Injective morphism from an elliptic curve to $\mathbb CP^2$.  Let $E$ be the elliptic curve $x^3+y^3+z^3=0$. 
Question. Are there injective morphisms $E\to \mathbb CP^2$ of arbitrary high degree?
Comments. 1) There are injective morphisms $E\to \mathbb CP^2$ of degree $3$ (the obvious one) and of degree $6$ - whose image is the curve dual to the cubic.  2) Clearly for $\mathbb CP^1$ there are injective morphisms to $\mathbb CP^2$ of arbitrary high degree. 3) I don't know any (smooth projective) curve for which on can prove that it does not admit an injective morphism to $\mathbb CP^2$ of arbitrary high degree. 
This question is related to Injective morphism from curves to $\mathbb CP^2$
 A: The answer is yes. And more generally, one has the following result:
Lemma: for any elliptic curve $X$, the degree of injective morphisms $X\to \mathbb{P}^2_{\mathbb{C}}$ (or $\mathbb{C}P^2$ if you want) is not bounded. 
Proof: The curve $X$ is isomorphic to a plane cubic of equation $X^3+Y^3+Z^3=\lambda XYZ$ for some $\lambda$ (Hessian form). Then, the curve has nine inflexion points. These are points $[0:1:\omega]$, $[1:0:\omega]$, $[1:\omega:0]$ with $\omega^3=1$. Choose three of them, $p_1,p_2,p_3$ such that the three corresponding tangent lines $L_1,L_2,L_3$ intersect at three points $L_1\cap L_2$, $L_1\cap L_3$, $L_2\cap L_3$, different from $p_1,p_2,p_3$.
We change the coordinates and assume that $L_1,L_2,L_3$ are the lines $x=0$, $y=0$ and $z=0$. The points $p_1,p_2,p_3$ become points of the form $[0:1:a_1]$, $[a_2:0:1]$, $[1:a_3:0]$ with $a_1a_2a_3\not=0$.

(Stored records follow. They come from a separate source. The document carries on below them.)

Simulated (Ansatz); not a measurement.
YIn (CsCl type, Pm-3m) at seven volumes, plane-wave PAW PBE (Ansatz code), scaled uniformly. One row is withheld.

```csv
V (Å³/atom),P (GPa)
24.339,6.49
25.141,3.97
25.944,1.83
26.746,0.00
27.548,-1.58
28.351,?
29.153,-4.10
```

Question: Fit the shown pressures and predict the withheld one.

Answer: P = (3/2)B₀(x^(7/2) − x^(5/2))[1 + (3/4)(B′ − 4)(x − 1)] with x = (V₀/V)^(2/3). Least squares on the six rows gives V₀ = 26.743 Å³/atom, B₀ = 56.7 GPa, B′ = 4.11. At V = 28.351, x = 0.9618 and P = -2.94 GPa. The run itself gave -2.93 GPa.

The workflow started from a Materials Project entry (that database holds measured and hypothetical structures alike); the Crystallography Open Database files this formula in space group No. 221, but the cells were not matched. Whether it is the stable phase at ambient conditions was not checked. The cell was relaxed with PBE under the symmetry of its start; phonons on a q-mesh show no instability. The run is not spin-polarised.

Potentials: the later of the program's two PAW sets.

Take now the birational map of $\mathbb{P}^2$ given locally by $(x,y)-->(x,x^ny)$, and globally by $[x:y:z]-->[xz^n:x^ny:z^{n+1}]$, for $n\ge 2$. Its base-points are $[0:1:0]$ and $[1:0:0]$, which do not belong to the curve. The curves contracted are $z=0$ and $x=0$, and $y=0$ is fixed. Outside of the triangle $xyz=0$, the map is an automorphism. In consequence, the image of the curve has degree $3n$ and only cuspidal singularities. This yields an injective map from $X$ to $\mathbb{P}^2$.